I think Toronto definitely is lacking in sort of the quality of accessibility that we have within the city. And that is to greenspace and transportation networks. I know there’s definitely things in the works to improve that for sure, but I think we should take it even further.
(Urban Planner)
They added taking it “even further” means considering concerns beyond physical and spatial barriers and considering what access means across several marginalized communities. Another environmental planner similarly argued that greenspace access considerations tend to fall short when it comes to cultural limitations including a lack of regard for sexuality and access for queer and marginalized communities:
[We must consider]… whether the design and the amenities, and the programming in that space are ones that meet your needs. So that could be a physical accessibility limitation, there’s lots of those in parks. But it could also be, you know, like a cultural limitation as well…And, so when I think about accessibility, I think of those different levels.
(Environmental Planner)
A key informant with a history of activism around queer use of greenspace concurred that language around “barrier-free” access planning is often limited to a focus on physical elements:
They don’t often think about accessibility in terms of sort of cultural or even social elements around who feels you know… welcome in a space or feeling like you know there’s something there that reflects the person, who you are and how you want to use the space.
(Queer Activist)
One planner suggested that although greenspace is framed to be “neutral” and “democratic”, they perceive some access barriers to be intentional within design and management practices:
What can happen in that space and who is meant to use it and what is the correct way of using a park or a public space and what is an incorrect way? I think, you know, people always talk about parks as these democratic spaces that are open for everyone, and you know, sometimes they’re talked about as neutral spaces in our cities and I think the more I’ve learned about parks and the more I’ve worked in this area, I realized that that’s that’s not true at all. They’re definitely not neutral spaces, they’re highly governed and they’re not open to everyone and that’s by design.
(Environmental Planner)
In the Toronto Parks and Recreation Facilities Master Plan, there is an entire section focused on “Accessibility for All” [46]. Therein it states that greenspaces are “integral and visible elements of the public realm” in Toronto and “must be truly accessible and inclusive to be effective.” Throughout the Master Plan there are discussions of improving accessibility through “convenience and fairness in access to resources” to provide a quality experience [46]. The idealism and lack of specificity when it comes to outlining targeted goals and implementation strategies in these documents becomes clear when the only notable action item following these statements is to review the permitting process for large group gatherings in greenspace to ensure they, and other amenities, are affordable.
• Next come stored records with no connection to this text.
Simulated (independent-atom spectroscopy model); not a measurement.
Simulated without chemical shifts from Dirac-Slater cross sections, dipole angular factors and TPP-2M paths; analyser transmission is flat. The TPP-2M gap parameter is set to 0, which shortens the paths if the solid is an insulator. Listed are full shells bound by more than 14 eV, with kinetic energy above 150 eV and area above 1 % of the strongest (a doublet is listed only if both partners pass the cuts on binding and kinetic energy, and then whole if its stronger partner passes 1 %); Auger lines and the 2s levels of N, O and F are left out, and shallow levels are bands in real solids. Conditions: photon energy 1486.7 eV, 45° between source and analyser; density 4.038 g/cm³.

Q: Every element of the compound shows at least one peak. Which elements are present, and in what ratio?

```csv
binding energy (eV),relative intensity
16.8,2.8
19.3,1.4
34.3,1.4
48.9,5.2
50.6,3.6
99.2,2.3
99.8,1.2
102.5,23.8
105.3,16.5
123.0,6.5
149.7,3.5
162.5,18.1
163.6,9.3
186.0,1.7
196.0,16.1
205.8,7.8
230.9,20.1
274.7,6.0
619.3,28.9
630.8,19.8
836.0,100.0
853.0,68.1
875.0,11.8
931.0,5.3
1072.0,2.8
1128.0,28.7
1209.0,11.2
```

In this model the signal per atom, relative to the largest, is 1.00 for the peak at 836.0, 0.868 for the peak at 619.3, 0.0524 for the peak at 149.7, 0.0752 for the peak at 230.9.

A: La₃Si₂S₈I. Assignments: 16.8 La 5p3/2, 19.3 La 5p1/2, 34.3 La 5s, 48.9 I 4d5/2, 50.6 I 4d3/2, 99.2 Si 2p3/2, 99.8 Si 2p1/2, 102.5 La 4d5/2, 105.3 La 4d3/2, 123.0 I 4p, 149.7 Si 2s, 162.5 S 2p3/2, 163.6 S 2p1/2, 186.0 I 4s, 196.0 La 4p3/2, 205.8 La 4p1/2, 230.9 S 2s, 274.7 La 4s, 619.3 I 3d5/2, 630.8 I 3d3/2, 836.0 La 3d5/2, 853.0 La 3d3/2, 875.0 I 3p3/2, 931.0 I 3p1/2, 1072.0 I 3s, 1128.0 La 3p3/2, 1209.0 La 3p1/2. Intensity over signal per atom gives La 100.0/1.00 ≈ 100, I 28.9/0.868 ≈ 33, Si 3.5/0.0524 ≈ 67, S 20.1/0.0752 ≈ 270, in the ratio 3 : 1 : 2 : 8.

The perspectives shared by key informants that have worked with planning bodies throughout their careers in Toronto indicated that while a more fulsome definition of accessibility is a goal, this has not yet institutionalized or become implemented through design and planning processes:
I think there are lots of really great people who are thinking this way already. I don’t think it’s institutionalized in a city setting in terms of how we plan and operate parks, but you know there’s a lot of really amazing advocates and urban thinkers I think that are already kind of raising this. We need to think about the social as much as we need to think about or even more than we need to think about the physical because that’s such an important element of inclusion, equity and access.
(Urban Planner)
In addition to what is enshrined (or neglected) in policy, multiple participants referred to the importance of symbolism at the ground level of lived experience, to creating inclusive, accessible park spaces, with specific attention drawn to the use of Pride and Trans flags (as seen in Figure 1). In the words of one respondent:
I think one of the aspects of public parks generally that could be changed is just to mark them as queer positive spaces, to have a pride symbol there and say this is a queer positive space and that signals to people who are going there looking to you know, like beat up queers or, like target queers, it signals to them that they’re not welcome doing that there, it makes it safer and welcoming to queers.
(Urban Planner)
Through ground-truthing, Trans and Pride flag-painted benches (see Figure 1 and Figure 2) were located and documented in Barbara Hall park, situated in Toronto’s “Gay Village” neighbourhood. Notably, a police cruiser can also be seen in the background of the photographs, parked on the street that lines the park. A key informant who was involved in creating some of the flag symbolism in Barbara Hall Park reflected on how they felt contradiction when painting the benches (in the name of supporting one marginalized group), upon infrastructure that is simultaneously anti-homeless (i.e., arm-rests in place to prevent sleeping), adding that they chose to proceed because it was a step in the right direction:
So we put some trans and rainbow benches in that park. You know the rainbow crosswalks, trans crosswalks, I was kind of part of the group that did some of that. So these are the symbols, right? So it’s a good way to say you are welcome, it’s clear, it’s coded, it’s feasible. But it’s kinda like pride [parades/celebrations], when people are still hungry and homeless the day after. So what about the day after, when people are still sleeping in parks? I find myself making contradictions in my life, trying to make a difference. But the benches do seem like a good symbolic thing.
(Queer Activist)
It can be gathered from this reflection that the greenspace benches are symbols, in this particular context, of both acceptance and exclusion. The representative flags may intend to signal that 2SLGBTQ+ communities have a place in greenspace, yet there is still inadequate consideration for the intersections of multiple forms of social marginalization (particularly given the queer community is disproportionately represented among homeless populations). This also evokes further thoughts around morality and which aspects included in the lived realities of queer life are acknowledged and publicly accepted.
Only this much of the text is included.